In 1983, he met Paige Phillips at a party in California. She had been Miss Alabama and the 1981 Miss America runner-up. He showered her with gifts and kept asking for dates and finally she relented. And in 1984, at 22, she became Paige Burns.

She asked him to give up the limousines. She told him he was being pretentious.

Still, he held lavish parties at his 14,000-square-foot mansion in Paradise Valley and invited all of Arizona's power brokers.

By the 1986 election, he was one of the largest campaign contributors in Arizona.

"We didn't discriminate between Democrats and Republicans," says one employee. "We gave to anyone with a vote."

John McCain, Goldwater, Snell, Terry Goddard, everybody came to his parties.

"He spared no expense to impress those he needed to impress," one associate says.

But close associates say Burns didn't enjoy the parties much because he didn't feel comfortable in groups. He is brilliant one-on-one, friends say, he is stilted and average talking to groups.

"It was weird," one says. "The magic would sort of disappear the larger the group."

And two ex-employees and a longtime friend say Burns, contrary to what onlookers might have believed, did not at all need to be the center of attention.

"The thing that set him apart," one friend says, "was that unlike about every rich guy I've known, Robert didn't want personal glory. He didn't crave attention, he didn't crave adoration, he didn't crave sycophants. In this way, he was very down-to-earth."

A few houses down from the Burns home lived ex-hockey star and real estate investor Hudi Bell, who had managed to pick up thousands of acres through massive land swaps with the BLM.

In 1986, Bell came to Burns and several others with an offer.

The year before, the federal government had been in a bind. Land was needed in northern Arizona for Navajo families dislodged by the Navajo-Hopi land dispute.

So the government worked a deal with rancher Glen Spurlock. In exchange for two Spurlock ranches in northern Arizona, the Bureau of Land Management would give Spurlock 15,000 acres west of Phoenix -- in Sun Valley.

Spurlock quickly sold the land to Bell for $678 an acre.

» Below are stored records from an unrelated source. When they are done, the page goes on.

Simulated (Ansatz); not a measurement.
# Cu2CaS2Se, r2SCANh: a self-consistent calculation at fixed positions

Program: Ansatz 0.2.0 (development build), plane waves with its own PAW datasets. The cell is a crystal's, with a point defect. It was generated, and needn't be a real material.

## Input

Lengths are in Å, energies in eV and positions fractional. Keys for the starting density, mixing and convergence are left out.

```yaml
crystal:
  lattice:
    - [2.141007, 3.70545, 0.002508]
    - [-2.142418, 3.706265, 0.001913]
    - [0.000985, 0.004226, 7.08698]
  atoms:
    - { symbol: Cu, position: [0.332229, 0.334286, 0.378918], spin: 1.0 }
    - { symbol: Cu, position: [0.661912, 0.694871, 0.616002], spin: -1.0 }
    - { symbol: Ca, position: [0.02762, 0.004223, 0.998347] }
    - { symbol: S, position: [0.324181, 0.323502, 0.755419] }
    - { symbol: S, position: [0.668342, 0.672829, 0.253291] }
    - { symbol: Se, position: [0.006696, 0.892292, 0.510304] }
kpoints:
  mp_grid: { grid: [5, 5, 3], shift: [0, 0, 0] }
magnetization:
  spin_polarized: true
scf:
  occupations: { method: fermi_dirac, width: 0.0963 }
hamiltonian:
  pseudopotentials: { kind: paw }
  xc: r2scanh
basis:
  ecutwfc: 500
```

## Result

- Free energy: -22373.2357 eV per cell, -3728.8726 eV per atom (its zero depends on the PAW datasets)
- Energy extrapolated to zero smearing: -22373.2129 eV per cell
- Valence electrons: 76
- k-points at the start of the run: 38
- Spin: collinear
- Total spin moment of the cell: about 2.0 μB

Then Bell acquired an adjacent 40,896 acres -- appraised at $29 million -- in another government land swap. He quickly began selling off the land in Sun Valley for as much as $2,900 an acre.

Burns bought 28,000 acres through one of his subsidiaries at a cost of $2,400 to $2,700 an acre. Bell pocketed more than $70 million on land appraised at $29 million.

And Robert Burns now held the biggest piece of land he'd ever owned.

Bell sold another 20,000 acres to other investors, with the largest chunk going to Al Gardner. Gardner later sold a large chunk to developer Bill Bliss, the fiery Chicago Irishman who heads Scottsdale Development Inc. Burns then brought Bliss and others into his dream city, and the original 48,000 acres of Sun Valley, Arizona, was in place.

Within three years, though, the plan would be in disarray. And Burns, Bliss and Ronson, all high-dollar, savvy, obstinate brawlers, would be bitter enemies locked in a ferocious legal battle for survival.


In 1986, Buckeye was an ugly little desert town only Buckeye patriots could love. Its streets and downtown were buckling, its tax base was eroding, it was surrounded by farmers who were lucky if they were just getting by.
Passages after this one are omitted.